Tuesday, August 24, 2010

Review: The Extraordinary Secrets of April, May, and June

Review in Short: This is an adorable, well-written story about three sisters with superpowers. It's told from multiple viewpoints (all three sisters) and the characters have a depth to them that comes from getting more than one person's perspective. The theme of sisterhood is the driving force of this novel and it certainly doesn't hurt that the characters, relationships, voice, and plot are so wonderful. Though the ending seemed to drag on too long, I completely fell in love with this book. 89/100 = B

Premise: 8.
Not long after their parents divorce sisters April, May, and June (re)discover powers that have been hidden since childhood. April can see the future, middle-child May literally disappears, and June can read minds. Though I don't encounter this much in the contemporary books I read, I know the discovery of powers is a pretty common theme and premise in fantasy and paranormal fiction.

Plot: 9. The storyline here revolves around the sisters dealing with having superhero-style powers and the aftermath of their parents divorce. New friends, love interests, and their complicated relationships with each other and their parents are a huge part of this plot and not to give anything away, but it's really interesting how the stories and characters intersect.

Characters: 10. I loved the characters in this novel. The sisters were so different and the depth of their thoughts and personalities were shown so well, especially with the multiple-POV narration letting you see certain events from different viewpoints. The dialogue between the sisters (and in general) was hilarious and spot-on. I loved it.

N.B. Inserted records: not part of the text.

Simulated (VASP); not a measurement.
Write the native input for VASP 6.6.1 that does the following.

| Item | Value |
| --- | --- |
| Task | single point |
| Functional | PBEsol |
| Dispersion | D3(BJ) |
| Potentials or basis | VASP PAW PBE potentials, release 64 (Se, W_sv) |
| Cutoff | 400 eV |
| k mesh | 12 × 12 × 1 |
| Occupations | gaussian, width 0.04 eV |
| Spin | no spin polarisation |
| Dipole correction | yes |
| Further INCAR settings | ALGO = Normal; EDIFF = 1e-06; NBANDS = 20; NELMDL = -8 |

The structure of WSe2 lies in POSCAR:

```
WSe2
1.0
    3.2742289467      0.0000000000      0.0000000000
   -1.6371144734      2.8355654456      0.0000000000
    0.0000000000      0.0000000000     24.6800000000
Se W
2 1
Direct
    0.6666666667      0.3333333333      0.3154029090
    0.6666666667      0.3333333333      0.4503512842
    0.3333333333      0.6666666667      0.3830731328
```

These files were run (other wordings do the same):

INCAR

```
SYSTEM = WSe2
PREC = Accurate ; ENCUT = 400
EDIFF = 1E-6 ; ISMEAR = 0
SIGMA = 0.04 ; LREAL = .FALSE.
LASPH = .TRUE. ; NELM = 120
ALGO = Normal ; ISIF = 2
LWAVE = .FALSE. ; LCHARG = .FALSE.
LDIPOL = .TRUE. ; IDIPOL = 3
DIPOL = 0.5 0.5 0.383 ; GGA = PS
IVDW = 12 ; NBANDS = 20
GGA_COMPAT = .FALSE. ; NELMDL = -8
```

Relationships: 9. First of all, I could not have loved the relationships between April, May, and June more. It's just not possible. They laughed and fought and talked like sisters actually do and as the story goes on their relationships develop and deepen. Another relationship I really loved was the one between April and Julian -- their conversations were hysterical and heart-warming. Really, the only slight problem I had with the relationships in this book was how suddenly the May-and-Henry dynamic seemed to change.

Setting: 8. A new school and new house are the settings for this novel but they both seem to be overshadowed by so much else. Which, quite honestly, works for this book. I didn't even notice until I set out to write my review.

Themes: 9. Friendship and family dynamics, but mostly sisterhood. This book was completely wonderful as far as the dynamic of sisters was portrayed and this, more than the divorce or superpowers, was what carried the story. Superlove.

Voice: 10.

Ending: 7. Okay, here's the one place I had issues with this book. The ending dragged on too long and I felt like the book easily could have ended before the last couple of chapters and been better for it.

Recommendability: 9.

Fangirly: 10. Okay, I wasn't expecting much from this book. Unlike so many others, I wasn't a big fan of Robin Benway's debut novel (AUDREY, WAIT!) and I so rarely read anything with a fantastical twist to it. But this is more contemporary than anything else and the relationships and characters are nearly perfect. I fell in love.

This book gets 89 out of 100, a B.
For readers looking for a sweet story of sisters and superpowers, anyone who liked Robin Benway's first novel, as well as fans of Maureen Johnson. Or, you know, just anyone looking for an incredibly awesome book.